Light Features to Consider
Lighting instruments come with a variety of features. Here are some important things to consider when shopping for a video light or light kit.
- Adjustable Beam Spread – Some things to look for in a light are whether you can adjust it between spot – a very focused, intense point of light, and flood – a wide, less intense, more even dispersal of the light.
- Stand Height – The height of the light stand might also be a consideration when buying a light. The light stand must be durable and have an adjustable height that will fit your needs. If you shoot a lot of scenes with people standing and moving around, you will need light stands that take the lights over their heads. If you are always shooting seated interviews, this might not be as important.

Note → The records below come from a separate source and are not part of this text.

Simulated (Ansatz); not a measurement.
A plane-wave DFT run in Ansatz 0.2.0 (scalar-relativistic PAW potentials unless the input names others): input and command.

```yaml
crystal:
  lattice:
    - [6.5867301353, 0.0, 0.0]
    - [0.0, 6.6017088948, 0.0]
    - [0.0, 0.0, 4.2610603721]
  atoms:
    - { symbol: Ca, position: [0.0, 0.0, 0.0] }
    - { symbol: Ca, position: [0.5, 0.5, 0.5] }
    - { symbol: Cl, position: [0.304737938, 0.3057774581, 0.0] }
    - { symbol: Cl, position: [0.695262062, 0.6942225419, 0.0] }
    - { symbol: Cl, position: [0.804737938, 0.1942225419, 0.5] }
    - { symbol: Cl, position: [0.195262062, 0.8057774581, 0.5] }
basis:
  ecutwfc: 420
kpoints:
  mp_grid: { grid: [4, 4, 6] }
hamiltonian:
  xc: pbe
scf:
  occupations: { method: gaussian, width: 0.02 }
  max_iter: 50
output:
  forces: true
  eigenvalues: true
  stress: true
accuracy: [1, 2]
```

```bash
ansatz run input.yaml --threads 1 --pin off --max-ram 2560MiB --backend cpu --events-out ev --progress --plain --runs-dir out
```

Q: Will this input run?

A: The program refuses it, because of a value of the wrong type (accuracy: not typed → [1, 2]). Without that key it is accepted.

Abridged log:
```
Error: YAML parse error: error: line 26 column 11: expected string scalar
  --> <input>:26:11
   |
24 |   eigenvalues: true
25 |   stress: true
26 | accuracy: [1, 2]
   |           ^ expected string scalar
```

- Portability – Another important feature is portability. Light kits should have a well-organized carrying case. If you do a lot of traveling, it is important to know that everything you need can be stored in your light kit and that it will withstand the abuse of baggage handlers. Keep in mind that weight is also an issue. If you have to lug your light kit all over the place, you will definitely want to find the lightest, most adaptable kit possible. If you travel a lot doing interviews, one relatively lightweight solution is to combine a couple of lights into one kit. If you have a soft light that comes in a case, there should be room in the case for a small reflector spot or pan light and an extra stand. This is an ideal interview lighting kit that won't slow you down as you travel. A padded shoulder strap on the case is also a big plus.
Lighting instruments come with a vast array of lighting accessories. Some of the more prevalent and important accessories include barndoors, scrims, mounting accessories, gels, reflectors, umbrellas and softboxes.
- Barndoors – Barndoors are a system of two or four metal doors that control the spill of the light. You can open these doors or close them to prevent light from spilling out the side of the instrument. You can also use them to create shafts of light, focus the light on a smaller area or flag the light off of a background.
- Gel Frame – Look for a light that has the capability to add gels, scrims and other lighting accessories.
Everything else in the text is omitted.